FBPO: All those guys you mentioned are British — not that there’s anything wrong with that!
CS: Well, that’s because I lived there, really. That was pretty much the period of the British musical rock & roll explosion anyway. Apart from them, I guess I was aware of Jack Casady and Jefferson Airplane, but really those four guys are my main influences.
FBPO: You’re credited as being the founder of Yes, which is especially cool because you’re a bass player! Tell me about the band’s formation. How did it come about? What were you trying to say?
CS: Well, I’d had previous bands that had been playing around in clubs, in England mainly, sometimes on the continent. That kind of was a precursor to Yes, with some of the styles that had developed in that band and some of the music. My original influence would really just pop! Motown became a big influence for me too. It influenced a lot of bands in England in the ’60s. By the time Yes got formed in 1968, we were just interested in having a band that had a high degree instrumental ability and also vocal ability as well. That was really the blueprint for Yes.
FBPO: Yes has long been a considered a pioneer among rock bands, the way you incorporated the then-new synthesizer sounds along with what people have dubbed “cosmic” lyrics, and the rest of the so-called “psychedelic” elements that seemed to hit the spot. Who did most of the writing and the arranging for the band?
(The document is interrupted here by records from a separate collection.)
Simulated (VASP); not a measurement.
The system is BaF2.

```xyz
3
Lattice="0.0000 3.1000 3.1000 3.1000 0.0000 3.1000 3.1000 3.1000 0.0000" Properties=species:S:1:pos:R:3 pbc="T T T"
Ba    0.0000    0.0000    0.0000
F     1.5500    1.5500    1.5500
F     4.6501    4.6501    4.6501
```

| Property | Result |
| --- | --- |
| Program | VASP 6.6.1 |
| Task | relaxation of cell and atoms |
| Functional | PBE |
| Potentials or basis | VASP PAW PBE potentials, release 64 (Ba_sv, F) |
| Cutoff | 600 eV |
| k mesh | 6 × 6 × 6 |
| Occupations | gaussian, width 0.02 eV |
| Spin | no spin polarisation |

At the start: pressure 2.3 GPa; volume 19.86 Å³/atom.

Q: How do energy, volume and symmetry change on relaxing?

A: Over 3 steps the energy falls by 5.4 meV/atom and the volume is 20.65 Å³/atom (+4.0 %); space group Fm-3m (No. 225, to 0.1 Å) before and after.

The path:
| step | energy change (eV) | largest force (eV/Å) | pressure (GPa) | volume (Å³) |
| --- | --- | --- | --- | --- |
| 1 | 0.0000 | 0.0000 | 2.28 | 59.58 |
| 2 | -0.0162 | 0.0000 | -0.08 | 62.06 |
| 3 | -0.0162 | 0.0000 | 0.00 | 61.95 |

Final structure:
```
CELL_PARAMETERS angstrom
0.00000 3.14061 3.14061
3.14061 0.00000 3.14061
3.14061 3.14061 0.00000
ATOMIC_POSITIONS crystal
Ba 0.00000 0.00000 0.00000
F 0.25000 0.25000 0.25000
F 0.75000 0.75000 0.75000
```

CS: Jon Anderson wrote a lot of the lyrics, although I also wrote lyrics. In a lot of Yes music, there are elements of more than one lyricist in the same song. We worked like that quite a bit. By the time The Yes Album, our third album, came out. Steve Howe joined the band and he became a writer and lyricist as well. We had a lot to choose from.
FBPO: Since the advent of rock & roll, so many bands have been trying to “make it.” Were you surprised at the degree of success Yes had attained?
CS: I think there was just an element of being in the right place at the right time with the right music. That’s really the story to any success. Luck comes into it, as well as ability. The Yes Album became a number one album in England, which kicked off the ability of Atlantic Records to start promoting us in the U.S., so we gained popularity in the States. There was no guarantee that anything was going to happen, but we did find a place.
FBPO: You sure did! You’re truly to be congratulated on such an incredibly long run. In the business of rock & roll, that’s no small feat. Can you share a favorite story that stands out in your mind? Maybe something that happened in the studio or a good road story?
CS: There have been many great shows over the years with Yes. [Laughs] I remember when we were doing the 90125 tour in 1984, after our third song, the whole of the audience just applauded for, I think, twenty minutes before we could start the next song. That was definitely a great moment. In the studio, of course, there have been many times when we’ve been pleasantly surprised about things we were doing and how things came together. We’ve had a good run, a lot of experiences.
FBPO: You told a good story at Bass Player Live! I think it was something about how the bass level on the board was very low, so it had to be cranked way up.
CS: Yeah, the headphone output I had was very tinny sounding. It didn’t have much low end on it. So the engineer at the time was surprised when the producer was saying, “I need to hear more bass, I need more bass,” because he wasn’t getting much bass on his headphones. He had decided to mix the album on headphones and that a lot to do with my general success, I think, because of that weak headphone socket. [Laughs]
FBPO: Well, we’re all glad for it! In the band, a fair amount of people have come and gone over the years. We certainly all remember Bill Bruford, Rick Wakeman and the others, yet somehow Yes has still managed to maintain a great deal of stability. Tell me about the current lineup, which is a mixture of some old and new faces, right?
CS: Yeah, right now and for the past couple of years, we’ve had a new vocalist, Jon Davidson, and he’s working out extremely well. He’s finding his feet more and more and the fans really like him. I’m very happy and confident about the way things are going with him. Of course, we’ve got Alan White and Steve Howe. They’ve been around since the ’70s, so they know what they’re doing. And of course, we have the return of Geoff Downes as well, who was in the band in 1980 for the Drama album and he returned in 2011 for the Fly From Here album. He’s a really good keyboard player.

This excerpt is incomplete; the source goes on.